Mugabe and Tsvangirai met for three hours on Monday in a bid to settle their differences, but "we are still poles apart," said MDC spokesman Nelson Chamisa. "There is no understanding between the political parties."

He said the MDC was hoping that diplomatic intervention by the Southern African Development Community (SADC), the 15-nation regional bloc that is the guarantor of the agreement between Tsvangirai and the 85-year-old Mugabe, could end the dispute. Leaders of a three- country SADC panel on security are due to meet with the Zimbabwean leaders in Harare Thursday.

"If that (SADC intervention) fails we have to push for a framework for free and fair elections," he said. If Mugabe decided to rule alone and without the MDC, "it will not be a government, it will be a Zanu-PF organ," he said.

Tsvangirai's withdrawal has seen a resurgence in state repression not seen since the inauguration of the transitional government in February.

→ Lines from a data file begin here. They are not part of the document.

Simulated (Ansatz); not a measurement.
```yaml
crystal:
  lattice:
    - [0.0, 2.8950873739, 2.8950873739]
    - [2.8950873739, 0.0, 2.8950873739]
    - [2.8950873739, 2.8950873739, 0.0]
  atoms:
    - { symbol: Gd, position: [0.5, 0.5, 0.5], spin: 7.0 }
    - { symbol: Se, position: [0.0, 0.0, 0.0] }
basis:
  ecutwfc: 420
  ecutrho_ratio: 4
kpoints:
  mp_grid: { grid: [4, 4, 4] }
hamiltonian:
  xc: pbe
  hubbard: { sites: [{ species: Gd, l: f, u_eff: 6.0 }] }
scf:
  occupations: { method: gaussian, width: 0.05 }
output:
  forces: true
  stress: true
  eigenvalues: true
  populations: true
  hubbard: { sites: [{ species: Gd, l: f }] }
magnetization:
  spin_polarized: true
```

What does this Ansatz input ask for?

An MDC residence was ransacked by heavily armed police at the weekend and two of the country's top civil society officials were arrested. On Tuesday, an MDC security official narrowly escaped abduction, the party said.

"We are beginning to see the forming of a storm of violence," said Chamisa, drawing comparisons with the presidential run-off in June last year, in which 100 people were confirmed killed by Zanu-PF loyalists.

Mugabe's unilateral appointment of cronies as central bank governor and attorney general, a wave of arrests of MDC MPs on what the MDC says are trumped-up charges, and the ongoing invasion of white-owned farms are among some of the issues threatening to collapse the government.